Indian Puppeteers message Peace and Nonviolence

By Indhrannie Pillay

The Ishara Puppet Theatre Trust performed their “Images of Truth – Satya ki Pratiroop” puppet show, to an audience of about 500 people in two shows at the Chatsworth ABH on 22 September 2007. The ‘images of truth’ show was commissioned by the Indira Gandhi National Center for the Arts in New Delhi. Dadi Pudumjee, founder of the trust said, “To date this is one of our most popular shows that appeal to both children and adults alike.” The show deals with Mahatma Gandhi and his ideologies of nonviolence and Satyagraha. The puppeteers reflect instances of Gandhi’s life in South Africa. “The aim of this show is to highlight the importance of us all to overcome hatred and wrath and to come together in unity,” he said. “We are using the puppetry and drama as a way to message peace and non violence.”

The Ishara Puppet Theatre Trust is one of India’s leading creative puppet theatres, which was founded in 1986 by Pudumjee, who has 40 years of experience in the puppetry industry.  His passion for puppets was ignited in his early childhood when he was gifted with a Pelham string puppet toy. This freak introduction into puppetry directed the path of Pudumjee’s life. In 1971, he obtained a Diploma in Puppetry and Creative Drama from the Darpana School Academy. In 1972, he travelled with the Darpana puppet troupe around Europe where he was exposed to various styles from the different countries which influenced his work. Over the next few years he was part of puppet shows all across India and abroad, until he founded the Ishara Puppet Theatre Trust.

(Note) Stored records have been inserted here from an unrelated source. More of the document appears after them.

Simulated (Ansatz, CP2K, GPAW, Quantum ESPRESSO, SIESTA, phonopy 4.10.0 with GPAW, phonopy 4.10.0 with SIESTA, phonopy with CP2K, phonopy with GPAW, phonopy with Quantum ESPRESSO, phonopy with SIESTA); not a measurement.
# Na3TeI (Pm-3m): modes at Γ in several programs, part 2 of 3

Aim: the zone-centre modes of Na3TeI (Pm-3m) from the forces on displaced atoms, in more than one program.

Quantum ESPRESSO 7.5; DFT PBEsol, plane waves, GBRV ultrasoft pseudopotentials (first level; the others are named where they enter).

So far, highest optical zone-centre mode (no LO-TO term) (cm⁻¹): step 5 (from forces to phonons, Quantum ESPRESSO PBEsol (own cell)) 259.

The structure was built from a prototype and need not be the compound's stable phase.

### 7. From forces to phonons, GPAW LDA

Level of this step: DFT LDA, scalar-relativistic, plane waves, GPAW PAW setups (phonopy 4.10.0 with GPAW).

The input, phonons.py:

“We use both modern and traditional puppetry techniques and hope to support, develop and maintain the traditional puppetry of India while also encouraging the renewal of the arts of puppetry,” Pudumjee said.  The Trust hopes to promoting education and entertainment via the medium of puppetry and drama “Ishara has been working with marginalized groups of youth in the fields of HIV/AIDS and Drug Use in partnership with UNESCO Paris and the European Union from 2004 -2006,” he said. At the end of the project six youth were successfully trained as peer educators. “These youth will use modern puppetry techniques and skills to facilitate workshops, awareness programmes, training programmes and performances with schools, institutions and NGO’s,” Pudumjee said.